Published online by Cambridge University Press: 10 November 2010
INTRODUCTION
Few would question the need to make language classrooms a place where genuine and meaningful communication takes place and not simply one where students “practice” language for its own sake. This emphasis on making meaning the priority in syllabus design and methodology underlies many aspects of contemporary approaches to language teaching. For example:
Communicative Language Teaching: The need to make communication the primary focus of teaching materials and classroom activities has long been a core assumption of communicative methodology.
Task-based language teaching: The use of tasks that serve to facilitate meaningful communication and interaction lies at the heart of various proposals for “task-based instruction,” which is an attempt to apply principles from second language acquisition research to language teaching.
Content-based instruction: A focus on real-world content and the understanding and communication of information through language is the key to second language learning and teaching in this approach.

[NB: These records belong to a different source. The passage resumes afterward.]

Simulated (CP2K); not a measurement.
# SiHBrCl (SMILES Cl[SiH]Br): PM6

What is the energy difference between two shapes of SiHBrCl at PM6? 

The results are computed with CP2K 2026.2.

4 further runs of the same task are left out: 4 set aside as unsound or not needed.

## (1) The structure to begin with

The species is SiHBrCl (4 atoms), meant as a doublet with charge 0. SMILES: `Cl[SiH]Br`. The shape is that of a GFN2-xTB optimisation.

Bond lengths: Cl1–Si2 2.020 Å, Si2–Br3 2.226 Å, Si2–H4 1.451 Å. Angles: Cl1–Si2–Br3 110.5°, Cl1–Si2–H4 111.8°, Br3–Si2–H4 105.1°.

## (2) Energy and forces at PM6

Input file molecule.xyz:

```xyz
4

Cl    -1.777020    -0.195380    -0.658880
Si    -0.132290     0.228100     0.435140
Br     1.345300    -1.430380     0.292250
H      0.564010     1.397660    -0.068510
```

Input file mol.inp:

The articles in this section focus on task work and project work as different ways of creating opportunities for language learning through problem solving, cooperative learning, collaboration, and negotiation of meaning – processes which many believe are central to second language acquisition.
Many traditional approaches to language teaching are based on a focus on grammatical form and a cycle of activities that involves presentation of a new language item, practice of the item under controlled conditions, and a production phase in which the learners try out the form in a more communicative context.